Editor’s Note: This article originally appeared on FreightWaves.com.
Advanced aerial mobility company H3 Dynamics has secured $26 million in Series B funding that it will use to accelerate its work to use hydrogen technology in its drones rather than the standard battery-powered model.
“Air mobility contributes to just 6 percent of the total CO2 emissions in the world. That being said, when surveying the logistics space, we realized some of the major participants have a great majority of their emissions coming from aerial transport; up to 66 percent of all CO2 emitting activities,” founder and CEO Taras Wankewycz told Modern Shipper.
“With continued e-commerce growth, and the growing challenges in international maritime shipping, air cargo is a fast-growing logistics segment meaning carbon emissions are going to be an equally fast-growing issue.
“Hydrogen electric unmanned aerial systems can fly several times further than a battery-electric equivalent,” Wankewycz continued. “If stored in gaseous form, it can be up to six times the duration of a battery drone—if liquid, that could be over 10 times.”

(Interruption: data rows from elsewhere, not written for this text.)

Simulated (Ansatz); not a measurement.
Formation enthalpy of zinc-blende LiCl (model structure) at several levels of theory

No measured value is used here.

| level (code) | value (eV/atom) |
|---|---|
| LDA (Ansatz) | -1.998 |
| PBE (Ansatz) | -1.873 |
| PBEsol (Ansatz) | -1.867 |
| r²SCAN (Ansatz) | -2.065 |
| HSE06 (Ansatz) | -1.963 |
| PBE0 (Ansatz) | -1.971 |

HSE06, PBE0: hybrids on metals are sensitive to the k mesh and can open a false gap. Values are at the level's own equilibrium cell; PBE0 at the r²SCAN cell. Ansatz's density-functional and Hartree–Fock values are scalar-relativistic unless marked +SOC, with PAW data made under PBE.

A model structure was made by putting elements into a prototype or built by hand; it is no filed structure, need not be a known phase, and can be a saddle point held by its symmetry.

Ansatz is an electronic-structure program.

The funding round for the Singapore-based company was led by Japan’s Mirai Creation Fund, which is backed by Toyota Motor Corp. and Sumitomo Mitsui Banking Corp. Other investors included:
- ACA Investors
- Capital Management Group
- Ascent Hydrogen Fund
- The venture arm of Singapore’s Economic Development Board
“We are delighted to welcome such an experienced and supportive group of investors as we embark on the next stage of our journey,” Wankewycz said. “Our investors share our big-impact vision and how we get there safely. They recognize that this is a long journey and that we must first address our immediate markets while solving key technical and regulatory challenges – before adding more complexity.”
Wankewycz has flirted with hydrogen-powered flight since 2006, working alongside NASA, Germany’s DLR and dozens of other research programs around the world. He formed H3 Dynamics in 2015 with the goal of constructing an autonomous charging infrastructure for battery-powered drones. Now, he plans to use that same infrastructure to enable autonomous, zero-emissions hydrogen technology.
Why This Matters
Aviation accounts for about 12 percent of all carbon emissions from transport, a fraction of the 74 percent of emissions pumped out by road transport. In fact, today’s aircraft have about twice the fuel efficiency as the earliest jet airliners from the 1960s.
But there’s a problem—demand is through the roof.
Air cargo is, both literally and figuratively, taking off. According to the International Air Transport Association, taking shipping to the skies has resulted in a projected $175 billion in air cargo revenue for 2021, topping last year’s record-setting $128 billion.
Even with leaps in fuel efficiency, a steadily rising demand for commercial air transport has the United Nations forecasting triple the current aviation emissions by 2050. Meanwhile, researchers from the International Council on Clean Transportation expect emissions to rise more than 1.5 times faster than the U.N. estimate.